The U.S. Intelligence Community estimates China will take until the end of this decade or longer to produce a modern force capable of defeating a moderate-size adversary. China will not be able to project and sustain small military units far beyond China before 2015, and will not be able to project and sustain large forces in combat operations far from China until well into the following decade. In building its forces, China’s leaders stress asymmetric strategies to leverage China’s advantages while exploiting the perceived vulnerabilities of potential opponents using so-called “assassin’s mace” programs (e.g., counterspace and cyberwarfare programs). The PLA hopes eventually to fuse service-level capabilities with an integrated network for C4ISR, a new command structure, and a joint logistics system. However, it continues to face deficiencies in inter-service cooperation and actual experience in joint exercises and combat operations.
Potential for Miscalculation
As PLA modernization progresses, three misperceptions could lead to miscalculation or crisis. First, other countries could underestimate the extent to which PLA forces have improved. Second, China's leaders could overestimate the proficiency of their forces by assuming new systems are fully operational, adeptly operated, adequately maintained, and well integrated with existing or other new capabilities. Third, China's leaders may underestimate the effects of their decisions on the security perceptions and responses of other regional actors.

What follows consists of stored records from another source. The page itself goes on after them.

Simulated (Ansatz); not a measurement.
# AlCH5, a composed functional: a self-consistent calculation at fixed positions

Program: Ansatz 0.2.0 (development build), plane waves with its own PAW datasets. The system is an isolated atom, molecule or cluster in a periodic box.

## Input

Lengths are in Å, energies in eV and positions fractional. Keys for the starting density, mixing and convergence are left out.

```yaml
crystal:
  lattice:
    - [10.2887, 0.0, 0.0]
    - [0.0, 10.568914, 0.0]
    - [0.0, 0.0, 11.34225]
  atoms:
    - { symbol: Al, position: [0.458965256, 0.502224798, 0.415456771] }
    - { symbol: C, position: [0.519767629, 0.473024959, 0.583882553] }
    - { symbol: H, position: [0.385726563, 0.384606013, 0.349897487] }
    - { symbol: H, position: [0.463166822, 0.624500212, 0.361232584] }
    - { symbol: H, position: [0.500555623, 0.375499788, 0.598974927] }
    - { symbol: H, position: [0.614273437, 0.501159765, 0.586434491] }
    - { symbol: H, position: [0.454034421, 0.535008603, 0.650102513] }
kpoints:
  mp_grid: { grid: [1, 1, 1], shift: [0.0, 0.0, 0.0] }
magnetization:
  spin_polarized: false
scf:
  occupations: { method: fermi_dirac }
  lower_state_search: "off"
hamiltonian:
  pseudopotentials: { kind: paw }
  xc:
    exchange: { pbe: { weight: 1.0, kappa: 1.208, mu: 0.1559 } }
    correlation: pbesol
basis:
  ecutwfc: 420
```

Emerging Anti-Access/Area Denial Capabilities
As part of its planning for a Taiwan contingency, China is prioritizing measures to deter or counter third-party intervention in any future cross-Strait crisis. China’s approach to dealing with this challenge centers on what DoD’s 2006 Quadrennial Defense Review refers to as “disruptive capabilities”: forces and operational concepts aimed at deterring or denying the entry of enemy forces into a theater of operations (anti-access), and limited duration denial of enemy freedom of action in a theater of operations (area denial). In this context, the PLA appears engaged in a sustained effort to develop the capability to interdict or attack, at long ranges, military forces – particularly air or maritime forces – that might deploy or operate within the western Pacific. Increasingly, China’s anti-access/area denial forces overlap, providing multiple layers of offensive systems, utilizing the sea, air, space, and cyber-space.
PLA planners are focused on targeting surface ships at long ranges from China’s shores. Analyses of current and projected force structure improvements suggest that China is seeking the capacity to hold surface ships at risk through a layered capability reaching out to the “second island chain” (i.e., the islands extending south and east from Japan, to and beyond Guam in the western Pacific Ocean). One area of investment involves combining conventionally-armed ASBMs based on the CSS-5 (DF-21) airframe, C4ISR for geo-location and tracking of targets, and onboard guidance systems for terminal homing to strike surface ships on the high seas or their onshore support infrastructure. This capability would have particular significance, as it would provide China with preemptive and coercive options in a regional crisis.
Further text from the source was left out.